Some quick thoughts on Canvas
Project Canvas – Google search, amusingly, predictably and depressingly, the top result is someone’s blog entry rather than anything official, and another search yields a 404, at which point you’re wondering: why bother, really, but I digress – anyway, Project Canvas (actual BBC Trust supporting documentation with Googlejuice as good as a wet sock, it’s almost as if they didn’t want responses to the consultation and had hit the project at the bottom of the stairs in a filing cabinet with a sign saying ‘beware of the leopard’ – you get the idea) is a new set top box proposal from BT, ITV and the BBC that, very simply, is (I believe) aimed at doing this:
- Freeview telly;
- PVR functionality; (Freeview+, formerly Freeview Playback or Freeview Playback)

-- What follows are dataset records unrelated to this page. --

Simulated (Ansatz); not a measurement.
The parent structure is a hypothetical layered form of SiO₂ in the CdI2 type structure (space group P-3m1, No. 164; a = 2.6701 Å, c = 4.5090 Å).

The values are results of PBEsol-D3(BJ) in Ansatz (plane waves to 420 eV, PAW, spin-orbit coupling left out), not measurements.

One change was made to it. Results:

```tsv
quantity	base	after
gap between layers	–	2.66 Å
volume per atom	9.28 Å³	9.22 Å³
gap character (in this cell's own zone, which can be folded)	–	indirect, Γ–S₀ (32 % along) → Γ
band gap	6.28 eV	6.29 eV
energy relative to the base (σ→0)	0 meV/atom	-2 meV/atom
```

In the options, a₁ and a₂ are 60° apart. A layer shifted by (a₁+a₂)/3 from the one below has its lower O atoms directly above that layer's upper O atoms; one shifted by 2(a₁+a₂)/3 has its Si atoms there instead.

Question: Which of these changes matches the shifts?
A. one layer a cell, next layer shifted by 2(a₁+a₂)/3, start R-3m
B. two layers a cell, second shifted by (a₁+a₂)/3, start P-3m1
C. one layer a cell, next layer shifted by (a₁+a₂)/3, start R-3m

- and, a new thing, telly content (and maybe more?) delivered over some sort of broadband connection
I am interested in the latter.
There are a few things we can unpack here from the third bullet.
- We could deliver telly over broadband (by which I mean linear video of varying length, like a TV programme); AND/OR
- We could deliver Other Things over broadband, because we have a reasonable two-way pipe for the first time
Let’s deal, very quickly, with the telly stuff, because telly is a multi-billion dollar industry and employs lots of people right now.
- You think you have enough channels now on Sky? You’re going to have a zillion. You’re going to have a gabillion googleillion, and I don’t use the term Googleillion lightly. Because what Canvas could do – and what its proponents think they have to do to get Canvas past the competition commission – is offer a level playing field. ANYONE could put telly on Canvas. (That includes You, sitting at home on your sofa, with a video of your kitten) as well as You, Ms. CEO of Super Indie) without having to bother with things like scheduling or finding a “broadcaster”.
- Some things – people, organisations – will help You the Audience find what you want to watch. Sometimes this is easy: you know what BBC One kinds of things are and what Channel 4 kinds of things are and Dave kinds of things. (Yes, I know, Dave as it stands with only a few original commissions and mostly reruns of successful content would probably need to be a Different Kind of Thing).
- Telly is boring. More people can make it, more people can distribute it, but good telly will probably always cost a lot to make. Good things, no matter what they are, will probably always cost a lot to make, or more to make than less good things (for certain values of ‘good’).
There is a simple way of dealing with this, because really, this is what the telly part of Canvas is:
- it’s telly, but on the internet. Anyone can distribute.
So for Canvas to survive, Canvas needs to be open. Otherwise the internet will win. (The internet will win anyway, and Canvas is only a medium term – say, 10-15 years, tops product anyway).
All Canvas is, for the telly part, is a trusted, branded box, that shows telly content that will probably already be on the internet (iPlayer, Hulu, Spotify for TV) on your television.
But here’s the thing. Your television is just a screen now. It can show anything it wants. And the internet doesn’t care what screen is attached to it, whether it’s a 30in PC monitor, a 52in 1080P “telly”, an iPhone or a Nokia N95 or a Netbook or an Asus Eee or a One Laptop Per Child. It doesn’t care. It’s just moving electrons around.
Canvas, though, and if I were Sony or Microsoft or Nintendo I might be shitting myself, can do one other thing.
It has a broadband internet connection.
- So you could make games on it.
- Or have a special British Museum application or service.
- Or pay your, er, licence fee.
- Or write an entry on your blog.
Up until the ‘your blog’ bit Canvas looked a bit like The Information Superhighway, where Content People would Deliver You Content.
But what if anyone could create content that Canvas displayed on that one big screen in your house, the telly?
What if anyone who, for instance, could work out how to code a website, could make something that worked on your telly?
The BBC has done this before with the BBC Micro. It took a computer, and put it in the hands of middle class people whose kids locked themselves in their bedrooms and built, for a time, the world’s leader in videogames. Amongst other things.
And by we, I mean everyone: companies. Individuals. The next Facebook. The next Hot or Not. The next Tetris. The next They Work For You.
And wouldn’t that be something?
All we need is for Canvas to be open and to adhere to already existing standards.
Put a browser on it. HTML5 in draft, upgradable, with all the bells on. I’d even not mind if Flash was on it. Adobe might even cut a deal. It’d be in their interests, anyway.
Make it open. Make it like the internet so anyone can put anything on it – you just have to find it.
That way: Canvas gets great content – telly, or anything else – and so do we, but so does the entire internet, and so does the entire world.